The whole locking around this case is a bit tricky and would deserve
some cleanup.

The basic rule for bdrv_next() callers is that they need to hold the
graph reader lock as long as they are iterating the graph, otherwise
it's not safe. This implies that the ref/unref pairs in it should never
make a difference either - which is important, because at least
releasing the last reference is forbidden while holding the graph lock.
I intended to remove the ref/unref for bdrv_next(), but I didn't because
I realised that the callers need to be audited first that they really
obey the rules. You found one that would be problematic.

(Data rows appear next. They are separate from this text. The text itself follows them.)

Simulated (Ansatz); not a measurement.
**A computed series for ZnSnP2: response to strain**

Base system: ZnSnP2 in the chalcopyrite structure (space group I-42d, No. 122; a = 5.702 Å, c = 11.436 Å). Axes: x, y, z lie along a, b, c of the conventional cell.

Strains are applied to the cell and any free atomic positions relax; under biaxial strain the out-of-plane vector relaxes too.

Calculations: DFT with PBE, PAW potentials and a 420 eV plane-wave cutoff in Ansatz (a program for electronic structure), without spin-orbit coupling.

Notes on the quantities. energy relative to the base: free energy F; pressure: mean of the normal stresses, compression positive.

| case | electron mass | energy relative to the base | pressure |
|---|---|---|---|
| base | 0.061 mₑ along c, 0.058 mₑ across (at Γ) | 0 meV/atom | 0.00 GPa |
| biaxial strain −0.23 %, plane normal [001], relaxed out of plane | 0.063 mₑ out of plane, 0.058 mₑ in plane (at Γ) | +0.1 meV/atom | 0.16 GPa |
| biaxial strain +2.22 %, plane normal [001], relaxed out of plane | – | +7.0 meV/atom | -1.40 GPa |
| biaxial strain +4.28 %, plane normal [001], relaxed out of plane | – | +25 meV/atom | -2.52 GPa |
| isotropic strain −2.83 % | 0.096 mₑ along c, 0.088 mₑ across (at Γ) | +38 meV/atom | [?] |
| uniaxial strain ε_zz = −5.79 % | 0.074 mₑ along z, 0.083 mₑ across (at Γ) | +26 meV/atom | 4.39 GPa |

The thing that bdrv_flush_all() gets wrong is that it promises to follow
the graph lock rules with GRAPH_RDLOCK_GUARD_MAINLOOP(), but then calls
something that polls. The compiler can't catch this because bdrv_flush()
is a co_wrapper_mixed_bdrv_rdlock. The behaviour for these functions is:

- If called outside of coroutine context, they are GRAPH_UNLOCKED
- If called in coroutine context, they are GRAPH_RDLOCK

We should probably try harder to get rid of the mixed functions, because
a synchronous co_wrapper_bdrv_rdlock could actually be marked
GRAPH_UNLOCKED in the code and then the compiler could catch this case.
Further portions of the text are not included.